Reputation: 815
BigQuery (BQ) has its own storage system which is completely separated from the Google Cloud Store (GCS).
My question is: why doesn't BQ directly process data stored on the GCS like Hadoop Hive? What is the benefit and necessity of this design?
Upvotes: 1
Views: 172
Reputation: 41
BigQuery gains several benefits from having its own separate storage.
For one, BigQuery is able to optimize the storage of it’s data constantly by moving and reordering it on the disks that it is stored on and by adding more disks and repeating the process as the database grows larger and larger.
BigQuery also utilizes a separate compute layer to query the storage layer, allowing the storage layer to scale while requiring less overall hardware to run the queries. This gives BigQuery the ability to call on more processing power as it needs it, but not have idle hardware when queries from a specific database are not being executed.

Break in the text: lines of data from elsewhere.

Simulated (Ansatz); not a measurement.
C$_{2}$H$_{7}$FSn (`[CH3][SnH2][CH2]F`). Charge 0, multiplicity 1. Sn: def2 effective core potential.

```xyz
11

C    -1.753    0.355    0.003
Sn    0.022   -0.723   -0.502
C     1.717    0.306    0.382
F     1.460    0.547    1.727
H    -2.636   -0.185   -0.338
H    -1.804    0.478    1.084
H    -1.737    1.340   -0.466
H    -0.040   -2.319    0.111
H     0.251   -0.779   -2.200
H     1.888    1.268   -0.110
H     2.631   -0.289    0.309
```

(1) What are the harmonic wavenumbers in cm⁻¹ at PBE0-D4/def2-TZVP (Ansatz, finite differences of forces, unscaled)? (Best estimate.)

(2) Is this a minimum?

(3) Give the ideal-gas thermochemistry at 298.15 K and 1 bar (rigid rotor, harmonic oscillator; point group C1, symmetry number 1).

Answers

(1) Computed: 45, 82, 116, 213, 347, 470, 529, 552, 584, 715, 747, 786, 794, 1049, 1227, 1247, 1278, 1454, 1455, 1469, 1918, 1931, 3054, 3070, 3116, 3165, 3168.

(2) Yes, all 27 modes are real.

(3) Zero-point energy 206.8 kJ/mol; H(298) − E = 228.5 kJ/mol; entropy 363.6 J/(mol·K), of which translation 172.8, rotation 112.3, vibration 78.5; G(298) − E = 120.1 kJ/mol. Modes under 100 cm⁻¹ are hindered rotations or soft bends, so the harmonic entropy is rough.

For a more in depth explanation of BigQueries structure and optimizations you can checkout this article I wrote for The Data School.
Upvotes: 3
Reputation: 1714
That is because BigQuery uses column oriented database systems and it has background processes that constantly check if the data is stored in the optimal way. Therefore, the data is managed by BigQuery (that's why it has own storage) and it only exposes the highest layer to the user.
See this article for more details:
When you load bits into BigQuery, the service takes on the full responsibility of managing that data, and only exposing the logical database primitives to you
Upvotes: 3